Lindsay v. Morse

129 Mich. 350 | Mich. | 1902

Montgomery, J.

In 1890 one Henry Gamble commenced an action of replevin against the petitioners in this case, and, upon the seizure of certain lumber under his writ, gave the statutory bond, with Patrick M. Gamble, whose estate is defendant in this suit, and Archibald G. Lindsay, complainant in this suit, as sureties. The lumber was sold for between five and six thousand dollars, and the proceeds turned over to said sureties, who for some years previous to this time were partners in the lumber business. The proceeds were deposited in the bank to the credit of the firm, and through the misunderstanding of the bookkeeper, as he testifies, were credited to Henry Gamble in his open account with the firm. The bookkeeper testifies that at a later date Patrick M. Gamble told him that “the money was paid to Lindsay & Gamble in trust, and although Henry Gamble had an interest in it, or might have, some one else claimed an interest in it, and it might not belong to Henry Gamble, and it might have to be paid to some other partythat the bookkeeper said that in that case he had better open up a separate account for it; and that Mr. Gamble replied, “Yes; do that.” The entry correcting the bookkeeper’s error and opening a new account, called, “Henry Gamble Replevin Account,’] was not made until, some time later, — several months after Patrick M. Gamble’s death. Mr. Lindsay’s testimony as to the understanding under which the money was received is as follows:

‘ ‘ Mr. Patrick M. Gamble came to me and told me that Henry Gamble wanted me and Patrick to sign the replevin bond, and stated there was no risk, because we should receive the property, or the proceeds of the property, as security against any liability that we might incur. On *352this fact I consented to sign the bonds with Patrick M. Gamble, and I received, not the lumber, but the proceeds of the lumber, in the sum of $5,000, or a little more. Lindsay & Gamble received it, but put it in their bank as security against any loss that might be sustained from the determination of the suit.”

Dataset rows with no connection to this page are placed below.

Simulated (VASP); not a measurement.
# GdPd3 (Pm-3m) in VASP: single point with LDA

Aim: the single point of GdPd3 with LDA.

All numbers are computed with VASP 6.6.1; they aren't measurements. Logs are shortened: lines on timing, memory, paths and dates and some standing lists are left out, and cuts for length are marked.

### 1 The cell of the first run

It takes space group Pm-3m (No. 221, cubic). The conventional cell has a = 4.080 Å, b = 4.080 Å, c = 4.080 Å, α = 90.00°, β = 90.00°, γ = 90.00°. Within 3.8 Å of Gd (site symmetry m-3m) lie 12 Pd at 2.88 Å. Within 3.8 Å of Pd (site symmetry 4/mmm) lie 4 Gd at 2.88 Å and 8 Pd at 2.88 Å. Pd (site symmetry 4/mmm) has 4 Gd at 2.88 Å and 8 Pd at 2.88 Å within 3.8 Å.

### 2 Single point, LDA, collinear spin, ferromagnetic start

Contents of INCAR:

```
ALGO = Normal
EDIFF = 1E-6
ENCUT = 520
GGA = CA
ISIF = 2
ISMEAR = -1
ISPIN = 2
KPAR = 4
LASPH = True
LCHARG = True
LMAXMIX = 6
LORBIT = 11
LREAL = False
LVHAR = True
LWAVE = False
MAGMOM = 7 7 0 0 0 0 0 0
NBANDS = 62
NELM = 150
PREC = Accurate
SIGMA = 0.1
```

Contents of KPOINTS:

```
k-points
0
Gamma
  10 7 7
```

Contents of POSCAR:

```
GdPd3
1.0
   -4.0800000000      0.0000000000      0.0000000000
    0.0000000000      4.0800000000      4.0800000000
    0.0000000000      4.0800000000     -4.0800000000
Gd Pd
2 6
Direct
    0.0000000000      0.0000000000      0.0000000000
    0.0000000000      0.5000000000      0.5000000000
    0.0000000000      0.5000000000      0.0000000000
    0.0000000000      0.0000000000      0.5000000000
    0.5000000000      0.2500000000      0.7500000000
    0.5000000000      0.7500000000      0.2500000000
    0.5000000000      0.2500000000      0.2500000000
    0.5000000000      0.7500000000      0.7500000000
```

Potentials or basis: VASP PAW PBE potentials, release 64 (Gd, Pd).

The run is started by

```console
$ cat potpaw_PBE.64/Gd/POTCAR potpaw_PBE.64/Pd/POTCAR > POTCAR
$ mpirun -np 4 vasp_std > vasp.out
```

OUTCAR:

Patrick M. Gamble died in February, 1891. In March, 1892, Mr. Lindsay filed the original bill in this case, asking for an accounting and winding up of the partnership business. In December, 1895, petitioners obtained judgment against Henry Gamble in the action of replevin for upwards of $7,000, having waived judgment for the return of the lumber. Execution against Henry Gamble was returned unsatisfied, and petitioners sued Mr. Lindsay on the bond and obtained judgment. Upon learning of the fund deposited with Lindsay & Gamble, they filed this petition to have it applied upon their judgment. Petitioners have never taken steps to obtain judgment on the bond against the estate of Patrick M. Gamble. The firm of Lindsay & Gamble is solvent, but Patrick M. Gamble’s estate is not.

It is claimed by counsel for the administrator that between the entry in November, 1890, and the second entry in August, 1891, “ the money had been applied to the payment of Henry Gamble’s paper, as far as it would go.” We are unable to find any testimony in the record to this effect, except what implication may arise from his having been credited with the money upon the books of the firm; and, as to that, it does not appear that the entry was acceded to by either of the sureties. It is true that the firm of Lindsay & Gamble paid out moneys on account of Henry Gamble, and Henry Gamble became their debtor; but the payments were made upon obligations previously incurred, and it does not appear that it was their intention to devote this particular fund to that purpose.

It was decided in Mannausau v. Wallace, 87 Mich. 543 (49 N. W. 1082), that the mere institution of an action of replevin and the giving of the bond by the plaintiff does not operate to pass title to the plaintiff; that the defend*353ant may, notwithstanding, repossess himself of the property, if it is in fact his properly. It would seem to follow that, where he is able to identify the fund realized upon a sale of such property, he would be entitled to pursue that fund. On the other hand, if we assume that, upon taking judgment, the defendants in replevin became creditors of the plaintiff in replevin, Lindsay and Gamble were sureties, and we can see no reason why, as to a fund in the hands of Lindsay & Gamble, received as a security for these sureties, the principal creditors may not be subrogated. In fact, we think the case of Union Nat. Bank v. Rich, 106 Mich. 328 (64 N. W. 339), is ample authority for such substitution. It should be noted that it is the theory of the appellant that the undertaking of Lindsay and Gamble upon this bond was not a copartnership undertaking at all, and this is apparently correct. The proceeds of this lumber were paid to them, not for the purpose of liquidating a liability to the partnership, but as security. Evidently for convenience, the fund was deposited in the firm account of Lindsay & Gamble. The assets of the firm were increased by that amount. The firm is solvent. There is no equity in permitting this fund, now in the hands of the receiver, to be diverted to the individual creditors of either of the partners.

The learned circuit judge decreed a payment by the receiver to the petitioners of the proceeds of this lumber, together with the earnings of said fund while in the hands of the receiver. We think the petitioners were entitled to this order, and the same will be affirmed, with costs.

Hooker, O. J., Moore and Grant, JJ., concurred. Long, J., took no part in the decision.